A second element here is actually from Psalm 72. Psalm 72 describes King Solomon and it kind of depicts a future king, a kind of messianic Solomon, a new Solomon, and it too describes Gentile kings bowing down to the Israelite King. And these Gentile kings bring him gold from, of all places, Sheba. Listen - in this Psalm it says this about the king, it says:

Long may he live, may gold of Sheba be given to him!

So there we have another connection with Sheba, right, this gold from the east from Arabia being given to him as a gift. But what’s interesting in light of Matthew's gospel is not only is gold from Sheba given to him, but the kings of Sheba are described as bowing down before him just like the wise men bow down before Jesus in the Gospel of Matthew. So in Psalm 72:10 it says:

…may the kings of Sheba...bring gifts! May all kings fall down before him, all nations serve him!

Alright, so other scholars have suggested then that what Matthew is doing is alluding not just to Isaiah 60 but to Psalm 72, and to the depiction of gold from Sheba -- Arabia -- being brought to the future king, the new Solomon, the Messiah in other words.

And this is interesting for two reasons. First, if that's correct then Matthew clearly associates the wise men from the east with the territory of Sheba, with Arabia, and the gold that is being brought to Jesus is a kind of fulfillment of that prophecy. But it's also interesting because it's precisely that Psalm -- Psalm 72 -- which leads to the tradition of "We Three Kings," right. Because Matthew never says that the wise men are kings. They’re just called magos, wise men from the east. It's the fusing of Matthew's account with the Old Testament Psalm about these kings bringing gold from Sheba that leads to the tradition that these wise men weren’t just counselors or advisers to kings but they were actually kings themselves, right.

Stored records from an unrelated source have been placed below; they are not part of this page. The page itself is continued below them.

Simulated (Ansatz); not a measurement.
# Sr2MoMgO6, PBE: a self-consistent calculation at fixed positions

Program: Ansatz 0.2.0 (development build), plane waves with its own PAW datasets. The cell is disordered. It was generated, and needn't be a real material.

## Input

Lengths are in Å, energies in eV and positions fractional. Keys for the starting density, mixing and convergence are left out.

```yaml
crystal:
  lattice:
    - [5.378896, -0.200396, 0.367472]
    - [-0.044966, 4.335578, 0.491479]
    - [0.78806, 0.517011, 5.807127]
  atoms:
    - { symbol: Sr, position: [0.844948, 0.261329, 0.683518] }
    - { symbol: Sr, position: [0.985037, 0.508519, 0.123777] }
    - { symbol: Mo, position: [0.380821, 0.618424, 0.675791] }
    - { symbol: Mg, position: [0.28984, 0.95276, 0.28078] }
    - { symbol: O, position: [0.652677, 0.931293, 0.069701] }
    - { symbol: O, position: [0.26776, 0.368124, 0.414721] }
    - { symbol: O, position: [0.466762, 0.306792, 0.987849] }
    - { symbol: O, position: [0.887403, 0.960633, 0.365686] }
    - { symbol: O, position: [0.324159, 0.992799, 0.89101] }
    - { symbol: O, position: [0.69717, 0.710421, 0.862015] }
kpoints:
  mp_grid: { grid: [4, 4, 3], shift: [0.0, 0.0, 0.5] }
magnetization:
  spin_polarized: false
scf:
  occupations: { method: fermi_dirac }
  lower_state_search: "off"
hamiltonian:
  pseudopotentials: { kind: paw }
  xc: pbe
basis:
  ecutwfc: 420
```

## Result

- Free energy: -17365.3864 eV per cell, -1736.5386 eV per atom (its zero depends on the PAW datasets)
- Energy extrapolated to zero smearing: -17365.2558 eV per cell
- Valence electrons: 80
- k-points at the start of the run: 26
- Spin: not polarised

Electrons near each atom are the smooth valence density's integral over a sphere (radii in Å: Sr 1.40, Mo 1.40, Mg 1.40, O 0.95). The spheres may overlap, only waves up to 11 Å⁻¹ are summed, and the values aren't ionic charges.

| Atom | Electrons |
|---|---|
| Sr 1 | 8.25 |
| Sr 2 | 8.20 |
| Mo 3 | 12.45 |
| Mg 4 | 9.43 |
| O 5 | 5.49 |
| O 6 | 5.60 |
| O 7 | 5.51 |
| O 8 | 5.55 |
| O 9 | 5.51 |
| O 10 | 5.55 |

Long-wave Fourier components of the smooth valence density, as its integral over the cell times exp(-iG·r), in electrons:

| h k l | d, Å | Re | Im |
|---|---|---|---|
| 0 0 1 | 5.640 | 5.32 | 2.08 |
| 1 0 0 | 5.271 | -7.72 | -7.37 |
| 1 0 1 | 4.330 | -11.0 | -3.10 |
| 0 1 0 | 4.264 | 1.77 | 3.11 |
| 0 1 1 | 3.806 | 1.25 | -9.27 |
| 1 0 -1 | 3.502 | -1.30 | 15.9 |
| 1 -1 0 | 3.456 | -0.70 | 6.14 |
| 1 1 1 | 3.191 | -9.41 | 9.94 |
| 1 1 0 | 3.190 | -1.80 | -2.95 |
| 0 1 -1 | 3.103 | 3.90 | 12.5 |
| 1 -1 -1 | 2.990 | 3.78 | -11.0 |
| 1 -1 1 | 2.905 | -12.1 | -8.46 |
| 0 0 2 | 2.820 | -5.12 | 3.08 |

And then the tradition of there being three kings is derived from the three gifts: gold, frankincense, and myrrh. It’s an inference from the text that developed in the course of time in the centuries of later tradition. So this is just kind of an interesting example of how in the Gospel of Matthew, if we look at Matthew carefully, certain elements of the tradition that we’re familiar with, the kingship, the identity of these men as kings, there being three of them, those aren’t actually in the text. But what is in the text is an implication that these wise men from the east have not come from Persia or Babylon as commonly thought, but the most likely explanation is that Matthew is describing wise men coming from the territory of Arabia. Which would fulfill the prophecies of the Messiah being a kind of new Solomon or should I say greater than Solomon. Because of course it is in Matthew's Gospel chapter 11, verse 42 that Jesus says himself that the Queen of Sheba, right, came from the east to hear the wisdom of Solomon but behold something greater than Solomon is here. That's what Jesus is in the Gospel of Matthew. He is not just the king of Israel, he's not just the Messiah, he is the one who is greater than Solomon. And to that effect these wise men from the east come and fulfill the Psalm about Solomon by bringing him gifts of gold and frankincense and myrrh.